The “Theory of Demand” is a foundational component of the SQA Higher Economics course, covered within the “Economics of the Market” unit. It helps students explore how consumers make decisions and how these choices shape market behaviour. Aligned with the SQA syllabus, this section supports learners to understand demand in both personal and broader economic contexts, including the role of price, utility, and market shifts. It’s a key building block for understanding everything from pricing strategy to government policy.

Key Concepts

The SQA Higher specification outlines the following key knowledge and skills around demand:

  • Effective Demand: Students should understand the difference between wanting something and being able to afford and willing to buy it.

  • Demand Schedules and Curves: Learners will interpret data to draw and describe demand curves, illustrating consumer behaviour at different price points.

  • Law of Demand: As price increases, quantity demanded falls — all other things being equal.

  • Utility: Including total, marginal, and diminishing marginal utility, helping explain why demand curves slope downwards.

  • Movements vs Shifts:

    • Movements along the demand curve happen when the price changes.

    • Shifts occur due to non-price factors such as:

      • Income changes

      • Prices of substitute or complementary goods

      • Changes in tastes, trends, or advertising

      • Demographic changes or population size

These elements are often revisited when students explore supply and market equilibrium, building on their understanding of how economies allocate scarce resources.

Real-World Relevance

Demand theory comes alive when linked to everyday decisions. Take smartphones, for instance. When a popular brand launches a new model, demand spikes despite the high price, often due to strong branding or peer influence — overriding traditional expectations of falling demand at higher prices.

More recently, the rising cost of energy during inflationary periods has shown inelastic demand for essentials like electricity and heating. Even with significant price hikes, consumption doesn’t drop substantially — students can explore why that is using concepts like necessity goods and income elasticity.

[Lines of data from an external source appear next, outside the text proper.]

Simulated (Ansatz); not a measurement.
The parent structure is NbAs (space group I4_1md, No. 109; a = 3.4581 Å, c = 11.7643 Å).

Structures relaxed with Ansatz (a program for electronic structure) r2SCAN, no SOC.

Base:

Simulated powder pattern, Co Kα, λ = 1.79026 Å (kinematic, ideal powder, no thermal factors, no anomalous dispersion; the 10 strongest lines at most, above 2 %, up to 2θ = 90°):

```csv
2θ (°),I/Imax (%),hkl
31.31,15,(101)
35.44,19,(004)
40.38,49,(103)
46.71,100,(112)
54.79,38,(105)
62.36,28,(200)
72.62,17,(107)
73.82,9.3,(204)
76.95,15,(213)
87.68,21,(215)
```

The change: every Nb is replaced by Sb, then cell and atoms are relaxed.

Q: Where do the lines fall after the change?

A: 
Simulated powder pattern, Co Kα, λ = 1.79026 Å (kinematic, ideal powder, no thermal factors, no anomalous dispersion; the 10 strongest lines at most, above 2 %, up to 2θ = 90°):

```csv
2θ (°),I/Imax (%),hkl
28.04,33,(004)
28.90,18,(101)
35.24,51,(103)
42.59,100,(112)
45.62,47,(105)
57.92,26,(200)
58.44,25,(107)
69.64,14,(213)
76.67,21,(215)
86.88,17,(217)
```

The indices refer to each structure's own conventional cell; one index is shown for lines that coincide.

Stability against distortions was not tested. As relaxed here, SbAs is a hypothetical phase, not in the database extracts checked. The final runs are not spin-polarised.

Local examples also resonate: a supermarket promotion may lead to increased demand for a product, even if substitutes remain available. These scenarios bring the abstract concept into students’ day-to-day world.

How It’s Assessed

Assessment for this unit in the SQA Higher course comes through two main formats:

  • Paper-based assessment tasks: These include structured short-answer and extended-response questions. Students will often be asked to:

    • Interpret and draw demand curves

    • Explain shifts versus movements along the curve

    • Evaluate the impact of price and non-price factors on demand

  • Command words: Expect terms like describe, explain, analyse, and evaluate. These guide the depth of response required.

Students will be assessed not only on their definitions and diagrams but also on their ability to apply the concepts in real-world contexts — particularly important for higher-mark questions.

Enterprise Skills Integration

Understanding demand isn’t just about graphs — it’s about thinking like a decision-maker. This topic supports:

  • Problem-Solving: Analysing market data and responding to changes in consumer behaviour.

  • Critical Thinking: Assessing why demand changes and predicting its outcomes.

  • Decision-Making: Evaluating what products to offer, at what price, and when — foundational for business planning or entrepreneurial thinking.

Mini-simulations or role-playing exercises (e.g. students acting as business owners responding to changing demand) can make this content active and memorable.

Careers Links

This topic supports Gatsby Benchmark 4 (Linking curriculum learning to careers) and Benchmark 5 (Encounters with employers and employees), especially when linked to:

  • Retail and Sales: Where understanding consumer behaviour is core to success.

  • Marketing and Advertising: Using demand theory to shape campaigns and pricing strategies.

  • Data Analysis: Roles that involve interpreting customer behaviour, pricing models, or market trends.

Even less obvious paths — like public policy or environmental economics — draw on these concepts when assessing how consumers respond to initiatives such as sugar taxes or subsidies on green energy.

Teaching Notes

Top tips for teaching this content:

  • Use data: Real-time examples from markets your students know (streaming subscriptions, trainer brands, fast food pricing) make it stick.

  • Visuals matter: Get students drawing, adjusting, and explaining demand curves to build confidence.

  • Avoid common pitfalls:

    • Students often confuse movement along the curve with shifts — reinforce with contrasting examples.

    • Utility is tricky. Frame it in practical terms — “the second chocolate bar isn’t as good as the first” usually works.

  • Differentiation: Use scaffolding for drawing and interpreting diagrams. Extension students can explore elasticity or apply demand theory to niche markets (e.g. vintage clothing or NFTs).

  • Suggested activity: Set a challenge where students act as entrepreneurs responding to changes in demand — what would they do differently with a new product?